Bon Jovi, The Beatles, American hip-hop and even a bit of Netflix.
These are the ways young call center agents are learning English – and they don’t even need to practice with native speakers.
Many of the most articulate English speakers in Latin America had the luxury of a private school education – in English – or the chance to study abroad in the U.K. or The States.
But Nearshore Americas spoke to a number of call center workers, often from humble backgrounds, who learnt just by having a sheer willing – and some help from their favorite musicians.
“I learnt mostly by myself,” says Daniel Torres, 23, a call center agent working for Konecta in Medellín, Colombia, with an impressive British accent.
“A lot of music and movies, I love video games, that helped me out a lot. I like a lot of Beatles, T. Rex too – they’re great.”
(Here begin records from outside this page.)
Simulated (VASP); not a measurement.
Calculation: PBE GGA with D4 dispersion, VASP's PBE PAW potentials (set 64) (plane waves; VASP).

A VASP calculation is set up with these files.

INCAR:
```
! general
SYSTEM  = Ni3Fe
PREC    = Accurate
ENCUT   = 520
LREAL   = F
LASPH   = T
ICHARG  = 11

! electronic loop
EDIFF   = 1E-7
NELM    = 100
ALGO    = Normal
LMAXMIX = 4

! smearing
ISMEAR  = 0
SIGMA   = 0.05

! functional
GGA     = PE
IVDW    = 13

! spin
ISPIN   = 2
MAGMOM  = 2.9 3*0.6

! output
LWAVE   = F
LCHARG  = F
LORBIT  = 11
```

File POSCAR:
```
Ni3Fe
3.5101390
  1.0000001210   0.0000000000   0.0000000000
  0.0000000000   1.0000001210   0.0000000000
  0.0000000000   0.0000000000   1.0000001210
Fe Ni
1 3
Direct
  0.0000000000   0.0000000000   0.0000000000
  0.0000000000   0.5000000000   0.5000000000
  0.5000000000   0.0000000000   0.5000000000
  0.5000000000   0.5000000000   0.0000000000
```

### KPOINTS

He adds: “I don’t have the chance to practice with foreigners that much. Sometimes if I can find them, I do. But I mostly record myself reading out aloud and recording it.”
28-year-old John Jairo Montoya Gaviria, also working for Konecta in Medellín, also said video games and music helped him.
“I started learning when I was 11-years-old, I started listening to a lot of music in English, watching movies and video games,” the musician says.
“I love hip-hop music, and I play in a band, so for me a lot of music from the States was what helped me learn.”
Both agents tell Nearshore Americas that they have never left their country and have not invested money in classes.
“Most of the time the people I speak to are surprised that I’m not in the U.S. but in Colombia,” says David.
Florentino Tapia, who heads up the International Operations Management at Konecta, hired both David and Daniel. He tells Nearshore Americas that they are the exact type of agents he looks for – rather than English-speaking candidates who were educated in the States.
“We have a lot of people who are bilingual and who are interested in working in an environment where English is needed,” he says.
“They [the agents] have to be very good at speaking English, have good communication skills, be well educated, or at least that’s how they should sound on the phone whenever they are interacting with customers.
“It happens a lot that those who have studied at an expensive school don’t always have the fluency that these guys have.”
“They are normally the best people to employ because they the ones who want to learn, who give me 120%.”
Carina Wills, 35, is a Business Development Research Manager in Tegucigalpa, Honduras for Knoah Solutions finds listening to different types of music helps her understand different accents in English.
“Bed of Roses by Bon Jovi really helped me,” she says.
“I learned that different people pronounce things differently. There are so many ways of speaking English and that’s something you can definitely learn by listening to songs.
“Listening to music really helped me with tenses too.”
Jess Rivera, 22, who works for Believo in Monterrey, Mexico, also found lyrics would help her with pronounciation.
“I mainly used music videos to learn English. I’m a big fan of hip-hop so Drake, Kendrick Lamar and J. Cole were all really helpful,” she says.
“When I was learning English I would read the lyrics first in Spanish and then in English.”
Other call center workers Nearshore Americas spoke to learned English via watching series on Netflix, with subtitles in English.
Another popular method was using online videos and tutorials, which can now largely be accessed for free thanks to the likes of YouTube.
But music was by far the most popular method of learning, and again, thanks to YouTube, young Colombians, Mexicans or Panamanians are able to watch their favorite artists perform, add subtitles and sing along.
“Repeating as much as possibly is key,” adds Carina.